But there is a quick way to catch up. Because whichever multiple-point plan emerges next, the takeaway remains the same: Hope is being allowed to stand in for strategy.

Ukraine hopes that Mr Trump’s support and battlefield conditions will improve enough that it can secure a better deal. Europe hopes that the United States will stay on board and that the war in Ukraine will not come closer to its own borders, and stop short of crossing them.

And the Trump administration hopes that Mr Zelensky will be unpopular enough, his country exhausted sufficient, to accept any deal and allow Mr Trump to claim that peace has been achieved.

Many have tried to define the war in Ukraine as one of attrition. It is not. It is a war of will. Victory will belong not to the side with more resources (the West being demonstrably more resource-rich than Russia), but to the side with the stronger, more adaptive, and unyielding will to win. Today, neither Ukraine nor Europe nor the United States can claim that advantage.

In Kyiv, a large and growing embezzlement scandal threatens to destroy public trust in Mr Zelensky’s presidency. The scandal has already claimed two of Mr Zelensky’s cabinet ministers, and on Friday, Mr Zelensky’s closest aide and longtime ally, Andriy Yermak, was fired after investigators from Ukraine’s corruption agencies searched his home in the capital.

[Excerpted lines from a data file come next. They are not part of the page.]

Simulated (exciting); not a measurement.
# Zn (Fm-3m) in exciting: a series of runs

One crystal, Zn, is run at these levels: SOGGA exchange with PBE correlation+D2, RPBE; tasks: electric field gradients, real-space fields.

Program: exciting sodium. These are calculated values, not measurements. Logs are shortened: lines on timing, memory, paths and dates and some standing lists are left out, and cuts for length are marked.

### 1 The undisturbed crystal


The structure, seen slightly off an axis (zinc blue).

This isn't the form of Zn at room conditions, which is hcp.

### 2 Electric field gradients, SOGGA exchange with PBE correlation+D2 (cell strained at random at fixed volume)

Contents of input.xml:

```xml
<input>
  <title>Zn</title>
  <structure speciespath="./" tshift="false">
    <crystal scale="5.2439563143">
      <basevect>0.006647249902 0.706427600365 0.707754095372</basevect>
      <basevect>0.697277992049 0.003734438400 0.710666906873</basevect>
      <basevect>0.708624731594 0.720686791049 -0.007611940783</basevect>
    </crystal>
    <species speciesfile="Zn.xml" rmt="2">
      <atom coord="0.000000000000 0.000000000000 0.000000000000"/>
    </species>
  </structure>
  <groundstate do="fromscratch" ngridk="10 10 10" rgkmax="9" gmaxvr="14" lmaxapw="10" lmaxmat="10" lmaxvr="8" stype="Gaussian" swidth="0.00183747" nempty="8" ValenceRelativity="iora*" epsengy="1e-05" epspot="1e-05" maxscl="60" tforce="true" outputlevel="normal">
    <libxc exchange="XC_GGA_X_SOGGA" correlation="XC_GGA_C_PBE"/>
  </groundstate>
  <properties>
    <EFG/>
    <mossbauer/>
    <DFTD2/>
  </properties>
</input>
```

Mr Yermak, who had been a key part of peace negotiations, was replaced by Rustem Umerov, the head of Ukraine’s National Security and Defence Council and a skilled negotiator, at the talks in Florida on Sunday.

At this critical moment in the war, Ukrainians are suspended in uncertainty. They wait to see whether Mr Zelensky is really moving away from the centralised decision-making that has defined his government and toward a more efficient wartime state, or simply making gestures to try to quell public anger quickly.

Ukraine is still facing a military shortage because its politicians are torn between the imperative to fight the war and the temptation to start fighting the next election. Scaling up domestic weapons production is necessary, but will require funding that, for now, simply isn’t there.

Washington has demonstrated its will again and again. The United States, which has drastically shifted course since the 2024 election, seeks an end to the war that will allow the Trump administration to move on — regardless of whether a real peace has been achieved.

Europe is lagging in implementing its rearmament agenda, is unable to resolve the issue of frozen Russian assets, and is dragging its feet on Ukraine’s accession to the European Union.

Russia, on the other hand, has spent all this time learning the lessons. The first year of the war dealt Mr Putin a humiliation that Russia has seldom known. Ukraine survived when the world expected it to fall, pushed Russian forces away from Kyiv, and reclaimed vast stretches of territory.

But in the subsequent years, Russia has meaningfully scaled up production and use of cruise and ballistic missiles and one-way attack drones, eroding Ukraine’s drone advantage. By offering outsize bonuses and salaries, it has sustained troop numbers despite staggering casualties.

Ukraine and key European partners may have successfully pushed back against some of the recent peace plans. But no one should be deceived: Unless the underlying balance of power changes, future peace plans will probably look much the same.

In war, circumstances are changed only by force — military, economic, and political. If the situation on the battlefield and inside Russia remains roughly what it is today, then by next year, Ukraine is likely to find itself in the same position: The heroism of Ukraine’s army and the resilience of its people, while extraordinary, will not prevent Russia from inching forward, seizing more lives and territory.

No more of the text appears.